So, I was at the market the other day, and I watched this guy march over to the beer shelf and grab a few bottles of this Arrogant Bastard Ale. I was intrigued. He was so resolute, a knowing smile stretched across his face, as though he had fond memories of its company, had waited all week to acquaint himself with it again, like an old friend. I ventured that it must be pretty damned good. I grabbed a couple myself.
You know, I've been wanting to make a beer bread for a while now, but I didn't know how to go about it. Does the beer help the dough rise? Do you replace all of the water with beer? Will it be gross? Will I get drunk when I eat it? If so, how many slices will it take? Further,what type of beer does one use?
So many questions have kept me hamstrung for months now, and so today I decided to just wing it. Worse case scenario, it's gross and then I just don't write a post about it. Best case scenario, it's excellent, and I get a buzz while I'm eating it.

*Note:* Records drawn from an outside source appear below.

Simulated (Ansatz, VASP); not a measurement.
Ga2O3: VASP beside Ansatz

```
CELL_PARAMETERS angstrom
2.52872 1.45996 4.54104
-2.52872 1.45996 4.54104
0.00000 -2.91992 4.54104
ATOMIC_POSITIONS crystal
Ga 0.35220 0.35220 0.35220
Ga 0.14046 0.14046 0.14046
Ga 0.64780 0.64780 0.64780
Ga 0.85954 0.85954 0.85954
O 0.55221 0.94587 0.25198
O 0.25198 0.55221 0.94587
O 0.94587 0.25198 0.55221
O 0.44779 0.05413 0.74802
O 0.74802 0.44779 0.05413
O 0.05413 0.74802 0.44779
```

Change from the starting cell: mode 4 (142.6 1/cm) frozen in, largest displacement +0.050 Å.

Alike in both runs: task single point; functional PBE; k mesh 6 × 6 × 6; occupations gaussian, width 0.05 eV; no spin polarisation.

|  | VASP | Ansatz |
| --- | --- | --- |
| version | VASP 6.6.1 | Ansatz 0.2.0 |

No buzz, but it is fabuleaux! And not for the faint of heart. As the bottle declares, this is an aggressive beer, and this aggression translates unto the baked loaf of bread. 'Liquid Arrogance', is how the company further describes its ale, and I would have to agree. The bread itself indeed tastes like the Arrogant Bastard that it is - definitively bitter, fruity, resolute. The notes of caramel echo in the tawny crumb. Powerful, yes, though it has its charms, perhaps that is its charm. It is absolutely beautiful with charcuterie and cheese (and the last of the beer from the bottle).
I used a 100% hydration, 100% organic dark rye starter for this bread, and equal measures of dark BRM rye and Arrogant Bastard for the levain. The just-mixed levain had a bitter-fruity aroma, and the next day it puffed up beautifully. I was a little afraid of how it would behave using beer in place of water, alas, my fear has been dispelled.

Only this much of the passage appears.